A Moveable Coma: Reviewing Tiko Tuskadze’s Supra5 min read
The place was home; the time, irrelevant. The year was the year of sourdough starters and dalgona coffee and ambitious recipes to kill time and fill your Instagram feed. That’s when Supra: A Feast of Georgian Cooking arrived in the mail.
As author Tiko Tuskadze explains in her introduction, family, tradition, and food are inextricably linked in Georgian culture. This cookbook, then, is not only an instructional guide, but a celebration of family and memory. Supra is filled with both appetizing food photography and intimate family portraits. Likewise, descriptions of culinary technique are presented alongside short but rich stories about Tuskadze’s family, especially her foremothers, who taught her how to cook.
The first thing you learn about Georgian food is that it is delicious. Georgia, despite its tiny size and relatively low international profile, has taken the food world by storm in recent years. Culinary tourism to Georgia is on the rise, and with each passing year magazines and websites take greater notice of Georgia’s palette of rich, hearty dishes.

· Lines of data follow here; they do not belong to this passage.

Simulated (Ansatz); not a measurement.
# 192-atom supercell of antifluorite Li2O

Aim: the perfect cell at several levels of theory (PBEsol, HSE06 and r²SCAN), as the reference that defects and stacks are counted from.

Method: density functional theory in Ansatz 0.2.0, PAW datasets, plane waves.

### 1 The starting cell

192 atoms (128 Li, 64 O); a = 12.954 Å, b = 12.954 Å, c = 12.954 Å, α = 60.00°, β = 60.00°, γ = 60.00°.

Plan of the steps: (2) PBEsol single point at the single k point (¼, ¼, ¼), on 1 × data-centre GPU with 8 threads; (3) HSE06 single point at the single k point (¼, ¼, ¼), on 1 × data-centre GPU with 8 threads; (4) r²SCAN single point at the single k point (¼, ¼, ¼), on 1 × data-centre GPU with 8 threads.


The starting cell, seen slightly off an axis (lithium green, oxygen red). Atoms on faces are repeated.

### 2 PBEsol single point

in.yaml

That’s the second thing you learn about Georgian food: if made correctly, it will kill you. A Supra shopping trip will run you several kilos of butter, potatoes, and cheese. And, if you’re a traditionalist, your meal will be served with generous amounts of wine. But oh, what a way to die!
The month was May, I think, and a cold snap killed half my poor vegetable garden. To console myself, I turned to Surpa’s heartiest, most nourishing dishes, starches that warm your fork and fill your stomach on a chilly day: lobios supi, a thick bean stew that comes smooth and savoury with just a tap of heat from that ubiquitous Georgian adjika, red chili paste; and akhali kartophili, fried potatoes served crispy, tender, and soaked in the fragrant oil of hot green peppers. Many of the recipes in Supra are simple variations on solid international classics (boiled beans, fried potatoes) that dare you to add a bit more chili than you might otherwise have ventured.
But let’s not kid ourselves. You don’t buy Playboy for the articles, and you don’t buy a Georgian cookbook for the potatoes. The first thing I did when Supra arrived was flip straight to the section on khachapuri. Khachapuri, for the babes among you who haven’t yet tried it, is Georgia’s cheese bread, their answer to pizza if the question pizza asked was “What could be better than me?”. Different varieties have emerged from different regions of Georgia, although the most famous is undisputedly the adjaruli khachapuri, with its distinctive boat-like shape and iconic egg drop.
I believe the only reason khachapuri hasn’t replaced pizza as the gut-buster of choice in North America is that its signature ingredient, sulguni cheese, is difficult to source. Sulguni is ubiquitous in Georgia, but although Americans keep sending people to space, they haven’t yet figured out how to replicate this slightly sour, slightly salty, intensely stretchy feat of dairy engineering. In khachapuri, baked sulguni brings a flavour, elasticity, and richness that no other ingredient can match.
Or so I thought. Tuskadze, the author of Supra, is also the chef-owner of London’s Little Georgia restaurants, and she has had to make do without a constant supply of Georgian ingredients for years. Her approximation of sulguni, as presented in Supra’s recipe for adjaruli khachapuri, is a revelation that will make khachapuri accessible to almost everyone.
Tuskadze’s secret – and here I feel like Prometheus stealing fire, or perhaps Pandora opening the box containing all the world’s calories – is a simple blend of two parts feta cheese to one part mozzarella, with a bit of milk spooned on top. If the feta is sufficiently crumbled and the cheeses are blended well, the mix will melt into a salty, stretchy, and rich filling that’s pretty damn close to the real thing.
A caveat: Some of Tuskadze’s ratios seem a bit off, or at least a bit unusual. Her recipe for adjaruli khachapuri calls for 8 cups of flour and 1 cup of liquid (the standard ratio for yeast bread is 5:3). I spent nearly half an hour kneading dough as rough as sand before heeding the siren’s call of the kitchen faucet and adding an extra quarter-cup of water. The recipe for akhali kartophili calls for an astounding 25 grams of dill, which is more than an American eats in a year (although admittedly about average for an appetizer in Eastern Europe). Tuskadze’s soko ketze, mushrooms with cheese, are made with equal parts cheese and butter; they are richer than some of her desserts.
Likewise, some of the portions in Supra are comically large. The lobios made for a hardy dinner Monday night; on Tuesday night, I thickened the leftover stew with flour and egg and fried it into savoury pancakes; and by Wednesday, I was able to pass off the last of it off as taco filling. In the introduction to her recipe for adjaruli khachapuri, Tuskadze cheekily writes that the dish is “very filling so is best shared among a few people”. One wonders, then, why her recipe yields 6 of those dreamy monstrosities.